I felt so bad!

iVillage Member
Registered: 12-01-2003
I felt so bad!
Sun, 08-08-2004 - 8:06pm
So a couple of weeks ago I was with my husband and son coming back from my mothers house, as we thought the restraining order had been dropped, when we were pulled over for a licence plate light hanging down. Guess what the local police that J is buddy buddy with had to arrest him as they said that the TRO was still in effect, needless to say I was so schocked as the court clerk had told me that it had been dropped, I explained this to the police and they said that the law is very clear on this that they did not want to arrest him either but that they had to and for me to find out what was going on. I went and talk to the courthouse and the lady I talked with said that the day I called to see if it had been dropped the clerk must have misunderstood what I was asking, as this particualr judge does not dropped TRO if it has been less than 6 months of getting one and then after 6 months it is very IFY!. So in short the TRO is still in effect and J has to go to court on Tuesday for violating it. I feel so bad in some ways because the only reason he was with me was because I told him it had been dropped, but I seriously thought it had. I wrote a letter to the Judge explaining this that J can take with him as maybe that will help him not get in so much trouble, it seriously was a miscommunication all the way around.

So in a way I am relieved that it is still in effect after reading the reply to my other post, as it has got me thinking. I am getting ready to move into a new nice apartment close to my son and my schools and hopefully I will be getting a scholarship. I don't want to give that all up, I told him that and I am not being fair to him, (BIG RED LIGHT)!!! I told him that I will not even consider having the TRO dropped now and that he can still have his visitation as is stated in the TRO, needless to say he got a little upset about that.

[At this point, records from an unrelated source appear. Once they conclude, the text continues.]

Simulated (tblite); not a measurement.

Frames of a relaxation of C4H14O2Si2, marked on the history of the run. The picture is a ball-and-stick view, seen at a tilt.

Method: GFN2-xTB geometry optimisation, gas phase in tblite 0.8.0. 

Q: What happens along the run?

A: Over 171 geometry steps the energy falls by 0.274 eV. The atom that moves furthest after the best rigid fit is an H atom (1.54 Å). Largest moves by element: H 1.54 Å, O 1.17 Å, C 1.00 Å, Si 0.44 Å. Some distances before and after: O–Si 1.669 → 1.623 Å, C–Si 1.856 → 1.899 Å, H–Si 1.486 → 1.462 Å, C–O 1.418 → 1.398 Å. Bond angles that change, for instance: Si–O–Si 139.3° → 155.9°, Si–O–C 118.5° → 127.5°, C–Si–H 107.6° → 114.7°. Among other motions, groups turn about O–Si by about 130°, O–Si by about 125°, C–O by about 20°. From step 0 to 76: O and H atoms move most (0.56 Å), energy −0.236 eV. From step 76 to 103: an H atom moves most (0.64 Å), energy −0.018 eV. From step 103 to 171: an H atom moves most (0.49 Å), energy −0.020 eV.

So I now have my mom saying that I need to write a letter the the judge telling him that I am missing out on a lot of family things as my family invites my H to everything going on, my brother's wedding reception, my other brothers baptism, my son's birthday etc, I have gone to these things but we just stay on oppisite sides of the place the event is going on at, but my mother wants me to lie to the judge and when I told her I won't do it she got mad. I told her that the TRO was good for another 5 months and then it won't be a big problem, she still does not get it, I am the liar for saying that my H beat the crap out of something I have never said. I am not dropping the TRO and they can both be mad at me all they want. I have a new life to start living and if I give into them I know I won't be happy at all. My H is mad becasue my son is going to have to have his tonsils out after his third b-day and he can't be there for that, not like he wanted to be there before. So anyways I just wanted to thank you all for this board as I have been learning a lot from here. Got to run, talk to you all later.